The Super Bowl is the most watched television even in America every year; this one event draws over 100 million viewers across the U.S. every year (NFL.com). Because of the gigantic audience, ad spaces are highly coveted and cost upwards of millions of dollars for a minute and a half of ad space. When companies only have about a minute and a half window to make an impact on the consumer, they have to make the ad as eye catching and effective as possible to have an effect on such a large audience. Many of these ads take a comical approach to get the viewers' attention, some try to compare their product to others to show why their truck can haul two times that of their leading competitor. However some companies, like Axe hair product, appeal to the personal side, and try to show how their product is a part of someone's identity as a human being, which is why Axe has the most effective and persuasive super bowl commercial of 2016.
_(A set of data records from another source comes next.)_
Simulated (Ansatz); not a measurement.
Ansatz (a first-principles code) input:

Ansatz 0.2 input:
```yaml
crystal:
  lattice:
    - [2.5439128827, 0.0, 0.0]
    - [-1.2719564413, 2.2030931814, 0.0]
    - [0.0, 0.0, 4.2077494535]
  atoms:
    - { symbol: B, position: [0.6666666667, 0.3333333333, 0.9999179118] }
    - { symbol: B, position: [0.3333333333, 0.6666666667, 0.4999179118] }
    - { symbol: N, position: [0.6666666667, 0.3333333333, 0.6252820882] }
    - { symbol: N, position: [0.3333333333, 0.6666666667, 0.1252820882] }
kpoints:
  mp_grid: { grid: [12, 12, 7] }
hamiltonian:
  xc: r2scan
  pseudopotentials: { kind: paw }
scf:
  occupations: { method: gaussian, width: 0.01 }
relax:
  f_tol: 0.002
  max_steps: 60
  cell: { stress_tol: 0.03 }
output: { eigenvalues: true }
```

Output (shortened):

The ad starts off with the camera on a billboard with a chiseled model and asks the question "come on ...  a six pack?" Which is then answered by the statement "Who needs a six pack when you have the nose?" and the camera pans down to a muscle car with a young man with a large nose and a cute girl in there with him laughing. The narrator then goes on to say "Or a nose, when you got the suit?" and an ambitious looking young man walking swiftly is shown. This cycle of rebuttal then is then repeated for many different types of people. Axe uses this pathos appeal to highlight the things that make people unique and interesting such as the great cross-dressing break-dancer dancer that has "the heels," or like the nerdy kid with the great hair whose "got the brains," or the tough bearded man with kittens who's "got the aweee," so that we can appreciate how axe is a universal product for everyone. Axe finishes the ad on the boy with the nose begging the question "Who needs some other thing, when you've got your thing" which calls the viewer to embrace the thing that made them unique which really appeals to the emotions of the consumer by creating such a connection with their style. The camera changes and pans up from a sink to a shelf full of axe products and calls on the viewer to go work on "your thing," the aspect of your look that makes you unique, and all the different people in the commercial are highlighted showing off their unique hair. Axe does a great job with their pathological argument because they really create a connection with the viewer by encouraging then to me more themselves.

Axe does a good job of appealing to ethos in their commercial as well because they are not trying to tell you how to style yourself. They're simply giving you the tools to be able to do so. The ultimate authority on a person's style and personality is the person himself because nobody can really tell a person how to dress or act. And since you are the best at knowing what makes you unique, you are the person Axe should be highlighting or trying to cater to, which is what they try to do by showing such a diverse type of people and hairstyles in their commercial.

In a conformist world that often tries to tell you that you should have the same phone as all your friends, or have the same, laptop, or jeans, or what have you, it is refreshing to see an ad like Ax's that really highlights the different traits and characteristics that make people different and awesome. Axe does such a great job at selling their product because their pathos appeal convinces you to be more yourself then you already are, by buying their product to create a look that makes you unique from those around you. With a the different styles, cultures, and people represented in the modern U.S. Axe does a great job at convincing you to buy their product by showing how it can help all those different types of people to be more unique and have their own look that reflects them.